The forecast comes following the more aggressive approach to tackling inflation adopted by the Bank of Canada (BOC) at their meeting on Wednesday.
The Bank completely terminated their QE programme when markets had been expecting merely a cut from C$2bn per week to C$1bn.
This would normally be expected to translate into a surge for CAD. Such an aggressive approach implies the bank will probably raise interest rates more quickly than previously thought in the future.
This would normally be expected to be positive for CAD as higher interest rates are attractive to global investors, leading to increased demand for the currency in question.
The move led to a dramatic rise in government bond yields which reflect interest rate expectations and Overnight Index Swaps (OIS), which price in future expectations of interest rates.
Canadian OIS went from pricing in 0.86% (86 bps) of rises over the next year to 1.25% (125 bps). Again this would normally be expected to lead to a more volatile move up for the currency - but it didn’t.
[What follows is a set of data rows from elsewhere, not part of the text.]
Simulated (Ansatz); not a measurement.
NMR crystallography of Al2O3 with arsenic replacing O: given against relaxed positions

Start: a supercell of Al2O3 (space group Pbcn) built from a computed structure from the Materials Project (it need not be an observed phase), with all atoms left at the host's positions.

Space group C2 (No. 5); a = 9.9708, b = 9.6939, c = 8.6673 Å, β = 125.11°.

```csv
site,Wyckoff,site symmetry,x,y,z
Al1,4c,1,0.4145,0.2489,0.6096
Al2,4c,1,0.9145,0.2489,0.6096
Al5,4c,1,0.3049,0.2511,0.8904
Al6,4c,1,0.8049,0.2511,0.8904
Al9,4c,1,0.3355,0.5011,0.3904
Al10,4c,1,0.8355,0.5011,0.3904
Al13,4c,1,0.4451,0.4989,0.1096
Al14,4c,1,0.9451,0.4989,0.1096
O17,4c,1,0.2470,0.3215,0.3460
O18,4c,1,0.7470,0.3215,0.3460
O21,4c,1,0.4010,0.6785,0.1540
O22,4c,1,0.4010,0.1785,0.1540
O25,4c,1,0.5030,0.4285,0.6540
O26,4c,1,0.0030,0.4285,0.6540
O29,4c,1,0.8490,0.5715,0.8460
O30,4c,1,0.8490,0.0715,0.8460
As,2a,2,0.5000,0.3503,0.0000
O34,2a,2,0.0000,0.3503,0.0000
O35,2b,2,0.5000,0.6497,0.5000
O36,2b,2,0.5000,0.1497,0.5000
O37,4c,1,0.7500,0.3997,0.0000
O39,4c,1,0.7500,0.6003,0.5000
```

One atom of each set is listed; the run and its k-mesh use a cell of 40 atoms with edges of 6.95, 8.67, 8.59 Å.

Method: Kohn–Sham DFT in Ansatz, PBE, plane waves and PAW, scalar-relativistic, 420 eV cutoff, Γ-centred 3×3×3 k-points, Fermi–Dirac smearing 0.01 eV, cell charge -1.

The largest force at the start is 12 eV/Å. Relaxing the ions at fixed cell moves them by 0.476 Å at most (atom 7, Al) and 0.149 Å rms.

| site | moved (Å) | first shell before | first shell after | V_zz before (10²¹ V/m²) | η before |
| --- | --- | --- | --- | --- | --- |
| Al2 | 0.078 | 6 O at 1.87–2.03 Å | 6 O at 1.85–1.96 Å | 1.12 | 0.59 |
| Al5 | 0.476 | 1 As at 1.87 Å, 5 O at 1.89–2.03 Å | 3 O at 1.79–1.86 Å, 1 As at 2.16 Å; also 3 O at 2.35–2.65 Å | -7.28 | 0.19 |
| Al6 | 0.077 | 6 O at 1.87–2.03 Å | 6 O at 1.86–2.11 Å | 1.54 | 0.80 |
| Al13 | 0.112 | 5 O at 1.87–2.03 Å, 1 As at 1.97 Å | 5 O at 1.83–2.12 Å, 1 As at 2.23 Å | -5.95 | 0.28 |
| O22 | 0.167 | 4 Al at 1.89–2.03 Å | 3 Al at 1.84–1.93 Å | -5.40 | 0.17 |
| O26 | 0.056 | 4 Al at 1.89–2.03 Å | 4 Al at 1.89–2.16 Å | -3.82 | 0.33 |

According to MUFG, the reason for this muted response is that the OIS and bond markets overreacted, whereas the muted response of the FX market was a more accurate reflection of the actual outlook for inflation based on the data available.
“While CAD supportive, we are cautious over the short-term and some adjustment in the rates curve given the scale of the reaction yesterday could mean USD/CAD declines from here are limited.” Says Derek Halpenny, Head of Research Global Markets and EMEA at MUFG.
Halpenny further points to a lack of support from economic data for the higher inflation expectations reflected by OIS and bond markets. GDP data was revised down and revisions for CPI in 2022 were, “ still only marginally higher than before by the end of next year - 2.1% versus 2.0%.”
Interestingly, in the case of GBP/CAD, the less aggressive CAD forecast is reflected in price action. From a technical perspective the pair has hit a major trendline within a long-term sideways market. This is expected to provide tough support for the exchange rate and potentially provide a floor for a bounce.
Above: GBP/CAD weekly.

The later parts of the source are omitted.